Sunday, January 5, 2014

Jungle Games and the Search for Snow

The dirty tricks weather gods have been playing with us this winter (cold but very, very dry) have actually a few advantages: it is not pissing rain, which I hate, mountain biking trails are in great shape, and fire roads in the mountains are covered with 3 inches of frozen snow instead of 3 feet of powder. So while the freshly tuned skis sadly lean against the garage wall, opportunities for biking abound.
A strong group of six riders got together Saturday at Tolt Macdonald park. This is my favorite place, a small area with countless singletrack trails, technical riding and the only color you see there is green of all shades. That place is a rainforest jungle. After the morning fog in the river valley burned off, it was a great sunny day.
Since each trail intersection has between two and five possible trails to take, we decided to play a game of leap-frogging: the rider in the front of the pack will pull aside at a trail intersection and lets the second rider pick one trail, quickly, without planning. Then the first rides falls all the way back. This repeats at each trail junction. After four hours of playing this game, we almost got it mastered, but by then, most of us were toast. The trails here, with wet roots and roller coaster profile require one to stay in tall gear and power through, tight turns have to be leaned steeply, and this much body English is quite tiresome. It is also very difficult to take pictures at Tolt, on an overcast day, one needs a very fast lens in the green darkness, on a sunny day like this, the high contrast between shade and sun rays is challenging for digital photography. Luckily, Marc took a few pictures, so I can share one.

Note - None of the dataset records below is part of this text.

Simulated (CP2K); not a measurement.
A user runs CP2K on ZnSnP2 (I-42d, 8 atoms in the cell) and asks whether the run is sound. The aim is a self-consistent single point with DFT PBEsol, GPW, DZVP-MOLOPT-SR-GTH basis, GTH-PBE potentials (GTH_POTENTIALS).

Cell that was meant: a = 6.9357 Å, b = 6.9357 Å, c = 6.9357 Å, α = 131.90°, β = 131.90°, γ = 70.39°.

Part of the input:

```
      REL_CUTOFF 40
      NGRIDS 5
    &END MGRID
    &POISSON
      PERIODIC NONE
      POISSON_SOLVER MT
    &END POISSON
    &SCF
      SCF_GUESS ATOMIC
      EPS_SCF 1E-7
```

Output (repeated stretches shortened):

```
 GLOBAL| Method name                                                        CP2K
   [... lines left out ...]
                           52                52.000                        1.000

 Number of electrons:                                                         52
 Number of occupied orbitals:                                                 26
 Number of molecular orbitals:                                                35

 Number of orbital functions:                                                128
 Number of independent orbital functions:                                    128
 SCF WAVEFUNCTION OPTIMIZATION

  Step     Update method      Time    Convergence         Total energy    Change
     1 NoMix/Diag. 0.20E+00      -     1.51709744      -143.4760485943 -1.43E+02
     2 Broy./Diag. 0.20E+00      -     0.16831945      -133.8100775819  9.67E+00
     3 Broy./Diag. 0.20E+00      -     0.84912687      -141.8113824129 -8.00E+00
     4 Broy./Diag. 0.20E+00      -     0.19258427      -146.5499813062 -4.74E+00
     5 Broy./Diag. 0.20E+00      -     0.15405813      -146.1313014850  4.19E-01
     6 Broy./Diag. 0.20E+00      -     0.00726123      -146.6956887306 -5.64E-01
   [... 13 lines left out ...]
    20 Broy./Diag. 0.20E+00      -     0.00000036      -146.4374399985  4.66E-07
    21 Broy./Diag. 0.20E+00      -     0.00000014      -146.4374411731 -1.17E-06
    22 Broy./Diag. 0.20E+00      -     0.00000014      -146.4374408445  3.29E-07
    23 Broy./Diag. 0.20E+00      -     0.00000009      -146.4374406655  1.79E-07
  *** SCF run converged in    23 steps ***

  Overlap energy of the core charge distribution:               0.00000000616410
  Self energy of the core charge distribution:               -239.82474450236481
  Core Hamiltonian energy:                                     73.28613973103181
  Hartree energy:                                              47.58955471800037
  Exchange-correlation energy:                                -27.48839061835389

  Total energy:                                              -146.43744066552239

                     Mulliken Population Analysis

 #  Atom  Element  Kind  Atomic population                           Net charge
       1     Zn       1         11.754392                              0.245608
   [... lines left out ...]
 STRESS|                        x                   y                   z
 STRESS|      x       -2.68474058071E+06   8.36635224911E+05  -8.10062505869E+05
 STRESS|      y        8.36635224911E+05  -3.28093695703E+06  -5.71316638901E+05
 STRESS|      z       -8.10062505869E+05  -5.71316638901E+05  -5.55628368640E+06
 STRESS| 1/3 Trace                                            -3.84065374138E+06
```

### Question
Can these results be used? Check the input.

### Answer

Photo: Marc, Rider: Thomas
Sunday was a blue carbon copy of Saturday and I planned to ride the fat Pepper up Highway 410, closed in winter, from the gate at Silver Springs up inside Mount Rainier NP towards Sunrise visitor center. This is a popular XC ski route under normal conditions, but today the surface was anything but normal. The highway surface was a mix of bare asphalt and ice, with more ice as I climbed up. At one point, the road turned and I found myself sliding from one edge to the other, down the camber, no matter how much I counter-steered. This will be fun going down, I thought, but quickly forgot about the ice at the intersection with Sunrise Park Road, which had a good snow cover and was packed by trucks and snowmobiles.

The next 4-5 miles were super enjoyable, except it was cold in the White River valley and the slant winter sun reached it only at few spots. Warmed up by the climb, I removed my Hestra gloves and unzipped all layers, just to stop a few minutes later to put the gloves back on, add a balaclava and to close all zippers.

No bike stand needed
I soon reached the junction with Sunrise Park road, which climbs steeply the northern slope of the valley. I found the road completely untracked, started my uphill climb, only to get stopped abruptly by my rear wheel crushing the icy crust and sinking about a rim deep. The sides of crust now grabbed the tire, making it really difficult to ride. I let lots of air out from both tires, got in the saddle again and leaned on the handlebar while pedaling standing to lighten the rear wheel. This worked fine for about fifty yards, until my front wheel dug through, almost making me fly over the bars (uphill!). So I returned to the junction and took the road towards the White River Camp, which had multiple snow machine tracks. Here, I had to shift the granny gear to keep moving, thinking about how hard it is ridin' them fat bikes on snow.

At the camp, I had the whole picnic area for myself (actually, I did not see a soul on this 20+ mile ride). My effort was also rewarded by a decent view of the big hill, but frankly, the best views of Mt. Rainier were during the morning drive, just past the Muckleshoot Indian reservation. I guess when you climb a mountain, you rarely see it.

After two Clif bars and a whole chocolate bar (!), the downhill was fun - in a packed track, the speed increased scarily, but slicing the crust kept the speed in check. I did not realize how steep this road was! With much less pedaling effort, I started to get cold, until I reached the ice rink on Hwy 410. Here, mostly sliding with one foot down to feel the road surface, I almost crashed several times, took a few good pedal pins into the shins, but this ice rodeo kept my adrenalin levels high enough to forget about the cold.
Back at the Sno-park, it took a full thermos of sweet chai to defrost. I am bringing this hot drink to each of my snow bike rides now.